Scott MacGillivray and Ted Okuda did a nifty interview with Sammy Petrillo for Filmfax # 53. SP remembered Duke being "like a father" and about eight years his senior. Unlike Dean and Jerry, these two stayed friends. Herman Cohen said Jerry came over to Realart and got in a cuss fight with Jack Broder. Big-shot Hal Wallis wanted a piece of Jack too for imperiling jack the former was hauling out of Martin/Lewis tills. But for Broder's integrity (and the fact Wallis didn't offer enough for the negative) BLMBG might have been sold to the senior-league producer and destroyed. That certainly was Hal's objective. Reflect then, upon Bela Lugosi Meets a Brooklyn Gorilla sharing with Citizen Kane more than mere greatness. Both came perilously close to being lost forever to us!



A Pressbook So Hurriedly Done As To
Mix Up The Photo Captions
 1952 trades treated Bela Lugosi Meets a Brooklyn Gorilla like something smelly in the punch bowl. Wagons circled to deny legitimacy to Broder's effort. Variety saw "irony" in Jerry having given Sammy Petrillo a spot on his Colgate Hour, and now comes the upstart  poaching Lewis (and Paramount) preserves. Hal Wallis' calling for a print of BLMBG was reported, much as President Truman might have ordered his next White House screening. Well after all, 'twas players like Wallis and Paramount who were buying ad space in Variety, not low spades of Broder ilk (I looked, but found no trade ads for BLMBG). Carbon copies never pay off, said I Love Lucy scribe Carroll Carroll to Variety columnist Jack Hellman. He was put out with Lucy/Desi and other acts being aped: Dean Martin and Jerry Lewis will still be great when Duke Mitchell and Sammy Petrillo are just two names in the phone book, said the truculent team-player.

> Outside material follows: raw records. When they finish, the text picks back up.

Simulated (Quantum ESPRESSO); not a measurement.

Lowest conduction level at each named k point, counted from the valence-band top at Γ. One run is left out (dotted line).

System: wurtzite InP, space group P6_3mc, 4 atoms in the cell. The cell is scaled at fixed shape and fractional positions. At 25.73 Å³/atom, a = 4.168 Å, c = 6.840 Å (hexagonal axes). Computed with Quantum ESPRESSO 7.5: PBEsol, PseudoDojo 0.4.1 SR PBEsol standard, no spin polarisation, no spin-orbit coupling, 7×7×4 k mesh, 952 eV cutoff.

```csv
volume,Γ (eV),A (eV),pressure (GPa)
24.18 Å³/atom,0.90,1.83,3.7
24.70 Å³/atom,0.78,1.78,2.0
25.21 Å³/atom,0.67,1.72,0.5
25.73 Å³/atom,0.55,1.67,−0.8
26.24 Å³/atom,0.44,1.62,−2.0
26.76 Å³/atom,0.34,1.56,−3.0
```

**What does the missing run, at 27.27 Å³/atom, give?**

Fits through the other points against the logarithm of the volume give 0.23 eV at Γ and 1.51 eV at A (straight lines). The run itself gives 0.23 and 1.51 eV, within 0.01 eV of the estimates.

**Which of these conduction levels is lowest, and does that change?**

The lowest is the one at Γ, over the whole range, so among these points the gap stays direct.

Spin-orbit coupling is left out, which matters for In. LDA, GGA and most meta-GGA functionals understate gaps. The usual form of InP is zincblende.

Jack Broder managed a tail-end of August '52 opening for Bela Lugosi Meets a Brooklyn Gorilla at Broadway's House Of Horror, the Rialto. Duke and Sammy were thrilled enough to head down on their own dime from Jersey club-dates for fan signings and patron greets. Hadn't Dean and Jerry lately stopped traffic on Broadway? Hal Wallis office this week was reported doing a burn over the promotion build-up given (the) indie pic, said Variety, and insult to injury here was the Rialto blowing up news articles about the tiff and lobby displaying them. Broder boasted of legal threats he'd gotten, and Duke/Sammy had temerity to deny "any resemblance" between their act and Dean/Jerry's. Broder called the mirror images "coincidental," and said he'd like to do follow-ups with Realart's new fun-makers. Duke Mitchell showed his magnanimity thus: We're not trying to take anything from them (Martin and Lewis). We plan to continue in this business and we think the public accepts us on our own talent.


Variety's review put the stiletto in deep, calling BLMBG a  clumsily titled film that reaches hard for laughs which seldom eventuate (sez them!). M&P's copy of M&L was totally without success. They said Sammy lacked Jerry's "polish" (Wha?). Jack Broder meanwhile sought a co-feature to support wider release of Bela Lugosi Meets a Brooklyn Gorilla. What he got was Brit-made House Of Darkness, "a psychological murder film" with Laurence Harvey and Leslie Brooks. Broder wanted into first-run Los Angeles sooner, but faced a seeming embargo on "B" product in that crowded territory. Other low cost pics were finished but unable to get bookings, RKO's Tim Holt western Overland Telegraph and Bob Lippert's Tales Of Robin Hood among small-fry that would wait a year for LA playdates. Bela Lugosi Meets a Brooklyn Gorilla squeezed into four houses for mid-October play with Untamed Women, an independent with perhaps more marquee sizzle than plainer House Of Darkness. Grosses for the pair were strictly from hunger ... a first week the last week at three of the venues, with a "thin" $9,500 counted (compare that with $60,000 MGM's Ivanhoe took in two theatres during the same frame).


Soft was most subsequent biz, Buffalo in November with $8,000 or close, Denver doubling BLMBG with Yankee Buccaneer for $6,500. Showmen that used Realart oldies might take Bela Lugosi Meets a Brooklyn Gorilla  --- others wouldn't be bothered. It all had faint aroma of a boxoffice freeze-out. Was Paramount applying pressure upon theatres not to book Mitchell and Petrillo? The frolicsome team meanwhile sought gigs where they could be found. Duke and Sammy appeared with BLMBG in Philly, then were Vegas Flamingo bound to appear with other impressionist acts. Two lads suffer from weak material, and after Petrillo's first Lewis image palls, nothing happens of yock-worthy humor, said Variety. An unkindest cut was Duke and Sammy's from a Los Angeles supper club that had booked them for two weeks during January 1953. Proprietor Larry Potter of same-named night-spot became somewhat ired over the boys' sandwich bit when a piece of bread fell on a salad, spattering a young customer. According to trade reportage, Potter did a burn and the verbal battle ended in an early exit for (the) team.